Cargill salt ponds subject to Clean Water Act protections, judge rules

in Community/Infrastructure

Opponents to development of the Cargill salt ponds in Redwood City celebrated a legal victory Monday after a federal judge found that the ponds are subject to environmental protections under the U.S. Clean Water Act.

In his ruling, U.S. District Court Judge William Alsup said the U.S. Environmental Protection Agency (EPA) wrongly decided last year to remove the Clean Water Act as a regulatory hurdle to development of the salt ponds.

The future of the 1,365-acre site has long been a controversial issue in the community. At one time, Cargill proposed to build up to 12,000 housing units on the site, but withdrew the project after facing opposition in the community and from environmental groups, which want the area fully restored into wetlands.

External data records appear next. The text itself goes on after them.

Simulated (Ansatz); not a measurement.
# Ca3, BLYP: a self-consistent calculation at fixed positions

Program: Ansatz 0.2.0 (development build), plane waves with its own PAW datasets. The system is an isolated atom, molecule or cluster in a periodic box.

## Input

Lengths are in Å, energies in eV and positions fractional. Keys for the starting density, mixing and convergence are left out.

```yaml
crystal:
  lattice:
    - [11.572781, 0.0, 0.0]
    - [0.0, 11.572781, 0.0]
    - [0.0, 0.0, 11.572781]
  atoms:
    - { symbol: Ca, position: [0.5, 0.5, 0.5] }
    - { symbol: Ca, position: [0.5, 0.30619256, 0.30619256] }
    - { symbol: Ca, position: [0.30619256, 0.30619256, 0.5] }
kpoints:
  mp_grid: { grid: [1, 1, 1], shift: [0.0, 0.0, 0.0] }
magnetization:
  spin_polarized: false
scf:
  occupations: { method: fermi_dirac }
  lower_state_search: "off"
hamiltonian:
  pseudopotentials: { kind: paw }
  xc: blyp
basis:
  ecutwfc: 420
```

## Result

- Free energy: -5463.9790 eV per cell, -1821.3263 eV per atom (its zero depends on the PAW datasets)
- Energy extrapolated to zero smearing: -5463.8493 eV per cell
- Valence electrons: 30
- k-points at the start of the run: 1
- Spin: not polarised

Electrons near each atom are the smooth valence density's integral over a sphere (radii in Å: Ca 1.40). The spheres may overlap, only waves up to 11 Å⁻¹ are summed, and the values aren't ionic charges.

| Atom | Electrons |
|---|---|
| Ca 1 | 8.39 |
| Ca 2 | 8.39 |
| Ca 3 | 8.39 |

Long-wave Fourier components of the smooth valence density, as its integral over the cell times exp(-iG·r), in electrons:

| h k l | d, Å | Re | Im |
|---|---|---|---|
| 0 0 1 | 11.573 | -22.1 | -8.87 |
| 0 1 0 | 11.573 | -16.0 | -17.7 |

In March 2019, the EPA ruled that the salt ponds should not fall under the jurisdiction of the federal Clean Water Act, which regulates pollution in U.S. surface waters and requires development proposals to obtain special permits. The EPA determined that the salt ponds had been converted to fast land long before the Clean Water Act’s passage in 1972, and thus they no longer qualify as “waters of the United States.”

A coalition of environmental groups —  San Francisco Baykeeper, Save the Bay, Committee for Green Foothills and Citizens’ Committee to Complete the Refuge — subsequently sued the EPA over that ruling.

Judge Alsup sided with the plaintiffs, saying the determination by the EPA’s headquarters in Washington D.C.. that the salt ponds are no longer “waters of the United States” is at direct odds with a 2016 study by the EPA’s regional office in San Francisco. That study found that just 95 of the 1,365 acres had been converted to fast land prior to enactment of the Clean Water Act.

The ponds, the judge added, “remain subject to CWA jurisdiction because they are wet (plus they are not uplands). And, they have important interconnections to the Bay.”

David Lewis, executive director of Save the Bay, praised the ruling, stating, “our case was so strong that the court didn’t need a full trial.”

“We’ve turned the tide and it’s a real renaissance for making the bay bigger and healthier,” Lewis said.

In a statement to the San Francisco Business Times, Cargill said it will examine “all future uses of the site while protecting environmental resources,” but did not indicate whether it would appeal the judge’s ruling.

“Obama Administration officials in 2015 determined that the site is not subject to the federal Clean Water Act, and the current Environmental Protection Agency reached the same conclusion,” the company said, according to the Times. “We disagree with the court’s ruling on critical facts, application of court precedent, and lack of deference to the administrative expertise and authority of the past two administrations to implement their governing regulations.”